Consider also that 4096 of our inputs (256KB) can fit comfortably into the L2 caches of most recent architectures. It is inexpensive to repeatedly load a chunk of 4096 examples.

Therefore, we operate in chunks, incrementing the accumulator for a single target bit using 4096 examples before repeating for the next target bit.

Performance

We will not bother to present performance numbers because, even with AVX512 VPOPCNTDQ, it is between 60 and 90 times slower than the implementation which we will now present.

Bit slicing

Consider that especially in the early iterations, most of our weights are unset. Consider also that we are only changing a very few bits; in the case of unit search, one bit, in the case of exp search, seven bits.
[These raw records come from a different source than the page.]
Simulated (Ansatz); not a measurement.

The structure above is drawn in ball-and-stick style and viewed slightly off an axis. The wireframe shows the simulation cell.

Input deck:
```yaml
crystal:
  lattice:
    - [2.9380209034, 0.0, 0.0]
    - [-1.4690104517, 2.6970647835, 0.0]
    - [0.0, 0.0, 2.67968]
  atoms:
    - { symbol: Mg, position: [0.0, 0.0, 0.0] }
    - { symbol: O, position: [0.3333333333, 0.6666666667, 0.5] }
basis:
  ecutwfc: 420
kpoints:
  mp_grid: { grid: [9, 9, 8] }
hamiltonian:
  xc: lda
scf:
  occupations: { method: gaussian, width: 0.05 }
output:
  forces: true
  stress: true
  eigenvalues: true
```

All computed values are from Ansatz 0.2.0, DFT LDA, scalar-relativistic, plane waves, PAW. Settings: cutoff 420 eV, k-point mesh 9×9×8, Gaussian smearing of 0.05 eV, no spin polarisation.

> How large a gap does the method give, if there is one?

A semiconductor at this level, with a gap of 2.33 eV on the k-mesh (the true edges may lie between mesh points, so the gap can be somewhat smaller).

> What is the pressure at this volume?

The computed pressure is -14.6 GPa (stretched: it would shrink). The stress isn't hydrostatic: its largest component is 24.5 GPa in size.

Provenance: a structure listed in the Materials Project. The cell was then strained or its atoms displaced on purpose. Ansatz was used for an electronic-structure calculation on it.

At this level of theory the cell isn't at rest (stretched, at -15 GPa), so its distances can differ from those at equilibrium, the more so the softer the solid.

Would it not be nice if we could tell our CPU to perform part of a computation, store the intermediate result, and complete it many different ways?

That would be truly wonderful.

Our popcounts rarely exceed ~20. This only needs five bits, and yet we are forced to use a minimum of eight, and in practice, 32 bits to store the sum. Would it not be nice if, when we need a 5-bit integer, we could allocate a 5-bit integer, for 5/64ths the cost of allocating a 64-bit integer?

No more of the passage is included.